RodionGork's blog

By RodionGork, history, 21 month(s) ago, In English

three men inventing something to drink

We know the problem of "maximal pair matching" (or "maximal matching in bipartite graph) — one of solutions for it is via "maximum flow" algorithms.

But how to solve certain extension of the problem?

Statement

There is a set of 3*N persons, gender-agnostic. We want to split them into N groups of 3.

For every two of them we know the value of mutual happiness of being together in the same group (e.g. we have a diagonally symmetric table 3N by 3N of happiness).
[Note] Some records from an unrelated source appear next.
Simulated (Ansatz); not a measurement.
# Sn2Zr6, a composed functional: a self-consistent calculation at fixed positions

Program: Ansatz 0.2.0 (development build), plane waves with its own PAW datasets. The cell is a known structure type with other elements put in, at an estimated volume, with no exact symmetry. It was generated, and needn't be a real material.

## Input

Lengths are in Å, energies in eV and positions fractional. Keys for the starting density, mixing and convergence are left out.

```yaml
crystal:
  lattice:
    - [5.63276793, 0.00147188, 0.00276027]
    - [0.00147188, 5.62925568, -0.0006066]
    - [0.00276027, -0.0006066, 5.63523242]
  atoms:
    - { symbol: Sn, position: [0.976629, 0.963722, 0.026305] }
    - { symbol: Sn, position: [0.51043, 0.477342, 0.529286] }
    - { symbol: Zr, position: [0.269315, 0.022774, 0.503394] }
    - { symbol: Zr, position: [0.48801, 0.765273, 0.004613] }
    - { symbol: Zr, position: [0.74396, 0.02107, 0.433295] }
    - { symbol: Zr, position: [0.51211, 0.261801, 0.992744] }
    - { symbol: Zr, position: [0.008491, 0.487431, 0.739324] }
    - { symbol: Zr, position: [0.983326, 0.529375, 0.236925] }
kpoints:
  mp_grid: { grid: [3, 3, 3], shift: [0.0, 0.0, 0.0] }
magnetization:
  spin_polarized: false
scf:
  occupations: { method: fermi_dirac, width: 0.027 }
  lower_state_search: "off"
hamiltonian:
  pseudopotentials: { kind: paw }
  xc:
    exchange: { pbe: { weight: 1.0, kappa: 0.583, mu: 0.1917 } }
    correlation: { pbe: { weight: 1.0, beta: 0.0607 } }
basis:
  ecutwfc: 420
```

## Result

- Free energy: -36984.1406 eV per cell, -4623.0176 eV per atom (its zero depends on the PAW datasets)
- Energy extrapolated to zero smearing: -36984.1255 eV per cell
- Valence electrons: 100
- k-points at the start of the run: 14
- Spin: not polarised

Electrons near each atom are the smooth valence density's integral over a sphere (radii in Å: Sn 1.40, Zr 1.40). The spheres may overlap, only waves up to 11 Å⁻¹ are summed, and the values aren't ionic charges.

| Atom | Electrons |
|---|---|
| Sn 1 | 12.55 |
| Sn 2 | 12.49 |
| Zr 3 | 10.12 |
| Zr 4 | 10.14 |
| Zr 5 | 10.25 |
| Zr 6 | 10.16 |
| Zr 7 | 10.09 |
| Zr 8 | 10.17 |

Now, how to maximize happiness? Assuming happiness of a group is sum of 3 pair's happiness in it — and total happiness is the sum over group's happiness.

Any ideas? Iterative random swaps may help in improving happiness but is there precise solution (without brute-force iterating over all possible group arrangements as their number increases pretty fast).

Thanks in advance!

  • Vote: I like it
  • +9
  • Vote: I do not like it

»
21 month(s) ago, # |
  Vote: I like it +8 Vote: I do not like it

As a newbie I am not able to answer your problem. But to the best of my knowledge, max matching in hypergraphs is NP-hard.

You might investigate max matchings in hypergraphs.

  • »
    »
    21 month(s) ago, # ^ |
      Vote: I like it +3 Vote: I do not like it

    For a newbie you do know some very curious keywords :) thanks, I'll check!